Ian Bicking writes:

 > Just for perspective, I don't know if I've ever wanted to deal with a URL
 > like that.

Ditto, I do many times a day for Japanese media sites and Wikipedia.

 > I know how it is supposed to work, and I know what a browser does
 > with that, but so many tools will clean that URL up *or* won't be
 > able to deal with it at all that it's not something I'll be passing
 > around.

I'm not suggesting that is something you want to be "passing around";
it's a presentation form, and I prefer that the internal form use
Unicode.

 > While it's nice to be correct about encodings, sometimes it is
 > impractical.  And it is far nicer to avoid the situation entirely.
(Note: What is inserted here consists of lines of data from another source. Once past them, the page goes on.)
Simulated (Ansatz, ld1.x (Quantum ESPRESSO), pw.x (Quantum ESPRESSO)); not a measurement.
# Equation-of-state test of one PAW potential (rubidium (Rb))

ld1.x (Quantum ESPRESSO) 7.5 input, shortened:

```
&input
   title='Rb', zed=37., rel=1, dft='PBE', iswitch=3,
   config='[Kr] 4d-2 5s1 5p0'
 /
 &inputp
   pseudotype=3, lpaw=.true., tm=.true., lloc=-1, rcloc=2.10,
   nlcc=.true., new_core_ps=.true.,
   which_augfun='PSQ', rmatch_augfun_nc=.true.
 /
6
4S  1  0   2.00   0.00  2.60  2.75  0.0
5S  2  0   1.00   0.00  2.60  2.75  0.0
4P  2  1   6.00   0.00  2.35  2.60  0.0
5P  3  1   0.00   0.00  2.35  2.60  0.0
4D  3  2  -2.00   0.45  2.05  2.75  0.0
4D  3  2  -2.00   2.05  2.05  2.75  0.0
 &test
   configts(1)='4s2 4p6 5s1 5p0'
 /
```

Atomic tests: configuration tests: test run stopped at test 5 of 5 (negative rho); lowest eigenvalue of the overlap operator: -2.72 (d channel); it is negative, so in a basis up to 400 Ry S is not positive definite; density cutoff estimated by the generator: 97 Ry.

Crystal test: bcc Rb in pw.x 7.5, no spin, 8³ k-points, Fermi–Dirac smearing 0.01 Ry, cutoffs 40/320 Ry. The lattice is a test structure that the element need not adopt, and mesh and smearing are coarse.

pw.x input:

But you cannot avoid it entirely.  Processing bytes mean you are
assuming ASCII compatibility.  Granted, this is a pretty good
assumption, especially if you got the bytes off the wire, but it's not
universally so.

Maybe it's a YAGNI, but one reason I prefer the decode-process-encode
paradigm is that choice of codec is a specification of the assumptions
you're making about encoding.  So the Know-Nothing codec described
above assumes just enough ASCII compatibility to parse the scheme.
You could also have codecs which assume just enough ASCII
compatibility to parse a hierarchical scheme, etc.

 > That is, decoding content you don't care about isn't just
 > inefficient, it's complicated and can introduce errors.

That depends on the codec(s) used.

 > Similarly I'd expect (from experience) that a programmer using
 > Python to want to take the same approach, sticking with unencoded
 > data in nearly all situations.

Indeed, a programmer using Python 2 would want to do so, because all
her literal strings are bytes by default (ie, if she doesn't mark them
with `u'), and interactive input is, too.  This is no longer so
obvious in Python 3 which takes the attitude that things that are
expected to be human-readable should be processed as str.  The obvious
example in URI space is the file:/// URL, which you'll typically build
up from a user string or a file browser, which will call the os.path
stuff which returns str.

Text editors and viewers will also use str for their buffers, and if
they provide a way to fish out URIs for their users, they'll probably
return str.

I won't pretend to judge the relative importance of such use cases.
But use cases for urllib which naturally favor str until you put the
URI on the wire do exist, as does the debugging presentation aspect.